I’ve had the opportunity to work at the Mississippi Department of Education (MDE) for the past two weeks as part of LEE’s Summer Fellowship program. I sought out this summer position for a few reasons. I’ve always been a big picture thinker, and I was very interested in learning about the entire leadership structure affecting public education, especially as it relates to constraints placed upon teachers. I had my fair share of frustrations with bureaucracy over the past two years, which piqued my curiosity regarding how decisions are made at different levels of organization. Admittedly, I also wanted to see how the MDE functioned given Mississippi’s infamous reign at the bottom of state education rankings. At the same time, however, I hoped to contribute my skills to helping the MDE achieve better outcomes albeit in some small way. Honestly, I didn’t know what to expect.
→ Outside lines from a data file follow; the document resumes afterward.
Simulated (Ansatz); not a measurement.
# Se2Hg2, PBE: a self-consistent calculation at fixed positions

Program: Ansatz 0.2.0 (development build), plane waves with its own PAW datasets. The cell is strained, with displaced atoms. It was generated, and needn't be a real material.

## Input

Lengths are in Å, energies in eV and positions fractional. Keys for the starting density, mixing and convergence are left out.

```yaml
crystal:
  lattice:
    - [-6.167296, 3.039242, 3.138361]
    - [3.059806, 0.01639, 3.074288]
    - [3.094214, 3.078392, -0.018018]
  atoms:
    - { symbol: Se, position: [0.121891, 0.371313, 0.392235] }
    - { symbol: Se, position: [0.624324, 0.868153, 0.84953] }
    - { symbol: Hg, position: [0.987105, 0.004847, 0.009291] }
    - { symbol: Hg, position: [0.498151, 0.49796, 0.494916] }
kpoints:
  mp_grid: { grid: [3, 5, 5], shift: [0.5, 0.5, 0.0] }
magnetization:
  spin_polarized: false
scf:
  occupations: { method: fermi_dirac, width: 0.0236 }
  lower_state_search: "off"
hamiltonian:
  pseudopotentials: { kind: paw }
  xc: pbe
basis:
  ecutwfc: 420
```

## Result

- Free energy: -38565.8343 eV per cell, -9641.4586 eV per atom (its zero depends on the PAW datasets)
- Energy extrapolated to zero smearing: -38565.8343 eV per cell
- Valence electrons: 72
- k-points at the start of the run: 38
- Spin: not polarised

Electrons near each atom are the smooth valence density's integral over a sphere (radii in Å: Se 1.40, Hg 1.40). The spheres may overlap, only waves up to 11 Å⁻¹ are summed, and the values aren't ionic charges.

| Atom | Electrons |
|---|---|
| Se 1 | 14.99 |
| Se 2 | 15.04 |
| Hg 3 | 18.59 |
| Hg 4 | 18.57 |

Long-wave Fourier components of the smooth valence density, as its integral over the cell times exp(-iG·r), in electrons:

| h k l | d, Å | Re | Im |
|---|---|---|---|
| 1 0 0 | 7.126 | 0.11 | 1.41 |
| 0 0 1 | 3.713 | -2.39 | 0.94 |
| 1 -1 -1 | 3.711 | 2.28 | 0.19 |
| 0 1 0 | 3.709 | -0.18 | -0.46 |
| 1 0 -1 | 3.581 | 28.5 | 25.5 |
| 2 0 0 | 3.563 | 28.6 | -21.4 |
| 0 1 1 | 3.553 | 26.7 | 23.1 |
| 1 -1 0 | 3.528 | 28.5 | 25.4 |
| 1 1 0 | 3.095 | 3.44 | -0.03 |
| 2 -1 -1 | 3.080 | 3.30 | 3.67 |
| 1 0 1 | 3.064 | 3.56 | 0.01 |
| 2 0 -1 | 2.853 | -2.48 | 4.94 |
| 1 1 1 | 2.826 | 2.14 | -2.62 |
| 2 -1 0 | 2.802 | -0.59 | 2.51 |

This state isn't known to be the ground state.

Two weeks in, I have to say that I’m enjoying the experience a lot. I miss my kids as well as getting a built-in workout around my classroom everyday. I’m trying to get used to having an hour-long lunch in which I don’t have to supervise a table of 25 teenagers. Still, I do miss that daily interaction.
“SIG funds provide an unprecedented opportunity for educators to implement innovative strategies to improve education for academically at-risk students and to close the achievement gap in Title I schools.”
I’m loving this mission-critical work for a few reasons:
1.) Creativity: the proposals we review include innovative ideas and provide opportunities for schools to “lift themselves up by their bootstraps.” We allow flexibility within the guidelines while also focusing on doing what works.
2.) Comprehensive: in order to be successful, I’ve been able to draw upon my prior experiences from student government finances to teaching. The workload of my office is a fascinating mix that seems like the work of a foundation and a consulting firm. My supervisor has a “Whole District, Whole School, Whole Child, Whole Community” approach, if you will, in order to ensure alignment between key stakeholders.
3.) Compassionate Capacity: just as a successful teacher works closely with each student to understand their individual needs, my supervisor doesn’t advise schools with cold, one-size-fits-all mindset. I’ve really enjoyed the human qualities she brings to the daunting task of disbursing $65 million dollars. While it would be easy to be condescending towards administrators of struggling schools, she instead seeks to attain mutual understanding in order to build capacity for the schools to “get their wings.”As my mother would say, the tone is “firm but loving.”
4.) Cool Factor: at four full-time staff members, my office is among the smallest at the MDE. That said, it’s unquestionably also among the coolest. I felt like a part of the family from day one, and it’s fun working with people who have a strong sense of passion and purpose for their work (and a good sense of humor). There is rarely a dull moment in the office and I enjoy being involved in the various day-to-day and long-term projects.
5.) Charter Charter Bo barter Banana Fanna Fo Farter. Me Mi Mo Marter…: I’m not strictly against charter schools, but I wish they served their original purpose! As explained by Diane Ravitch (yes, I know, but she often makes legitimate claims):
“[P]ublic school teachers could get permission from local authorities to open a small experimental school and then focus on the neediest students. The school would recruit students who had dropped out and who were likely to drop out. It would seek new ways to motivate the most challenging students and bring whatever lessons they learned back to public schools, to make them better able to educate these youngsters.
The original vision of charter schools was that they would help strengthen public schools, not compete with them.”
In a way, the SIG competition and accountability measures put in place offer a chance to see this original vision fulfilled. I love the sense of a learning community my office brings to the process in the sense that we get to see which ideas work and which don’t (the 17 schools receive on average ~3 to 4 million dollars over a three year period). Charters can be wonderful assets (*side eye*) that serve a vital mission, but the public needs to understand that traditional schools can achieve gains too!
I’ll elaborate more within the next week, but it will be bittersweet when I have to leave the office. With that said, I’m excited by the sense of possibility my work with the Office of School Recovery has given me. For all of the problems facing Mississippi, there are bright spots where competent, dedicated school leaders and teachers are working to turn the tables on the lingering Achievement Gap. I once was worried about leaving the Delta with a grim outlook on the future, but I now can authentically say I am more optimistic. Slowly, but surely, a change is going to come- and it’s going to come to those who make it happen for themselves.